Giuseppe Masetti

Design of a standardized geo-database for risk monitoring of potentially polluting marine sites

An increasing availability of geospatial marine data provides an opportunity for hydrographic agencies to contribute to the identification of potentially polluting marine sites (PPMS). This new acronym has been created not only to refer to shipwrecks of modern vessels, but also for other types of marine sites such as dumping areas, pipelines, etc. Independent of the specific type, a PPMS represents a potential source of pollution for the marine environment. Although several type-specific databases are available worldwide (from local to global scale), there is an evident lack of uniformity (e.g., different aims of data collection). A common approach description of these sites at local single-site level may permit aggregation for multi-scale decisions, e.g., for remediation and incident response. To adequately manage these sites, a standardized PPMS geospatial database (GeoDB) application has been designed to collect relevant information suitable for site inventory and geo-spatial analysis. In particular, benefits in structuring the data in conformance with the Universal Hydrographic Data Model (IHO S-100) and encoding using the Geographic Markup Language (GML) are presented. A possible practical storage solution is proposed using a GML-enabled spatial relational database management system. Finally, a Web GIS deployment is illustrated, being the simplest way to communicate to the public the collected information, with the related possibility of using the data as a Web Map Service in almost any GIS, allowing for better development and integration with other available datasets. The adoption of the PPMS GeoDB product specification as part of the IHO S-100 series would represent an innovative and important contribution from the hydrographic community to reduce, or at least better manage, environmental and economic risks related to PPMSs.
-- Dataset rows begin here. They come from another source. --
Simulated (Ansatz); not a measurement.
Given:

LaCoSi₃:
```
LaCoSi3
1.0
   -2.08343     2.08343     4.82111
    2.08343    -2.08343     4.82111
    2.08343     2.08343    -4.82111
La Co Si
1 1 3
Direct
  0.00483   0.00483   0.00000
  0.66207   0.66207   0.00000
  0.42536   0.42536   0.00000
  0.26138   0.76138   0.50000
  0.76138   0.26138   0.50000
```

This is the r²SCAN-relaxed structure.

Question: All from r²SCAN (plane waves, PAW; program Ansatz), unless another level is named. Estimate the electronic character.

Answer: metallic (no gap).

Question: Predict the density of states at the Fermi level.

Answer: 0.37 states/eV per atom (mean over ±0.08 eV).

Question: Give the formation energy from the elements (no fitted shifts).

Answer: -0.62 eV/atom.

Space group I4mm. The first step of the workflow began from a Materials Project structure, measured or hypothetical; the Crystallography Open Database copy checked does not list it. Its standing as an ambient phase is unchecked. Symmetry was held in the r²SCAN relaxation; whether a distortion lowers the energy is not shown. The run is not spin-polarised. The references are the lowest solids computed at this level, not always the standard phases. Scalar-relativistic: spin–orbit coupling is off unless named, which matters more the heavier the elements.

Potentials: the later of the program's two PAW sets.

A risk index methodology for potentially polluting marine sites

Attempting to assess the risk of a release from a potentially polluting marine site (PPMS) can be a very subjective process. The Marine Site Risk Index (MaSiRI) is designed to provide a more objective approach to this process by adopting a table-based evaluation scheme, while still allowing for the inevitable unknown conditions by including a subjective ‘expert correction’ in a suitably controlled manner. Building on a geographic database of PPMS records, the MaSiRI algorithm applies data filters to remove PPMS records for which it is not applicable and then estimates a basic risk index based on core data that almost all sites would contain. It can then refine the results for those sites that have auxiliary data, varying the assessed risk as appropriate, according to standard rule-sets. A risk level of confidence is computed and adjusted to express dynamic confidence in the risk value (e.g., due to reliance on estimates rather than measured values), and where appropriate an upper and lower bound of risk can be used to assess the range of values associated with an estimated parameter. This information can be visualized by a composite quality symbol proposed here. MaSiRI is demonstrated on three illustrative shipwrecks and then compared against the DEvelopment of European guidelines for Potentially Polluting (DEEPP) project database from the Pelagos Sanctuary in the western Mediterranean. The aggregate results of the comparison are broadly similar to DEEPP, within the limits of the comparison, but provide a more detailed analysis in the case of estimated pollutant volume and ubiquitous assessment of levels of confidence.

A Ray-Tracing Uncertainty Estimation Tool for Ocean Mapping

A tool to estimate the ray-tracing component of the surveyed depth uncertainty was created and made publicly available through Web services and a Web geographic information system. The estimation is based on a spatial variability analysis at the time of validity of two popular, global-scope sources of oceanographic environmental data. The tool has potential applications in all the phases of ocean mapping, from survey planning to data collection and processing.